Saturday, October 13, 2007

Independence

I think lack of independence has, in many ways, led to my depression and kept it from going away. My husband is away and I am noticing that I am free in a way I have not allowed myself to be in a long time.

I am free to turn on the heat when I want to without being afraid he will criticize me (I pay the bill...so not sure why he cares either way). I am free to go anywhere, with anyone, without being afraid he will get mad at me. I am free to do the things I like to do without feeling guilty about doing them. These things are informing me that I allow my husband to control me in so many ways. I give up independence to keep our relationship comfortable, to avoid conflict. I don't like that I do this.

I feel like I give away bits of myself by giving up my independence. I notice that whenever he has gone away I feel a sense of freedom that I do not feel when he is home. Alternately, my strong sense of needing my independence can be a big problem. I push people away because I feel suffocated, or feel like I need my space. I think this is a defense mechanism. I push them away before they get the chance to push me away.

I struggle so much with my fear of being rejected by others. I believe this stems from two things in my life: As a child and teenager I had to move with my family to different parts of the country every 2-3 years. Each time I moved I had to make new friends. I think I gave up some of my independence and became who people needed me to be in order to make and meet new friends.

Also, I had a father who dismissed my ideas all the time. He was the most important male role model in my life. His dismissiveness was heartbreaking as all I wanted to do was please him. I am 42 and he still dismisses me and I still try to please him. It still hurts me every time he rejects me. I do not know how to become independent in this relationship, other than avoid him, which is what I end up doing.

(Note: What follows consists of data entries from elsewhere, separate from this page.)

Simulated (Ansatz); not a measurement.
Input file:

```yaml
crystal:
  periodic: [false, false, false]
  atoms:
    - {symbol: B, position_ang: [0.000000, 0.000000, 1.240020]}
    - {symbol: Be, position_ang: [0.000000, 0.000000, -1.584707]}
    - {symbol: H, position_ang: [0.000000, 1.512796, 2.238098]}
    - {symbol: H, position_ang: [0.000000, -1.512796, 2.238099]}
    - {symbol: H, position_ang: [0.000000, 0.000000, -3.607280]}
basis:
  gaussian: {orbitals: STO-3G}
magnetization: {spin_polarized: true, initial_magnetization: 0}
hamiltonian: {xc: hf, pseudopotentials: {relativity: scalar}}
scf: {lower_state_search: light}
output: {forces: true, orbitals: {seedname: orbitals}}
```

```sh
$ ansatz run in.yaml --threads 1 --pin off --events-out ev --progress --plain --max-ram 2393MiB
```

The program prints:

I have replaced my father with a husband who does the same thing. It is strange, but the more I feel dismissed, the more I struggle to be close to the person dismissing me. This affects my independence. I do not feel safe being independent because I fear I will be rejected.

1 comment:

Polar Bear said...

" I do not feel safe being independent because I fear I will be rejected."

I can certainly understand that. I know what it's like to become whatever other people want me to be. You do lose yourself when you do this.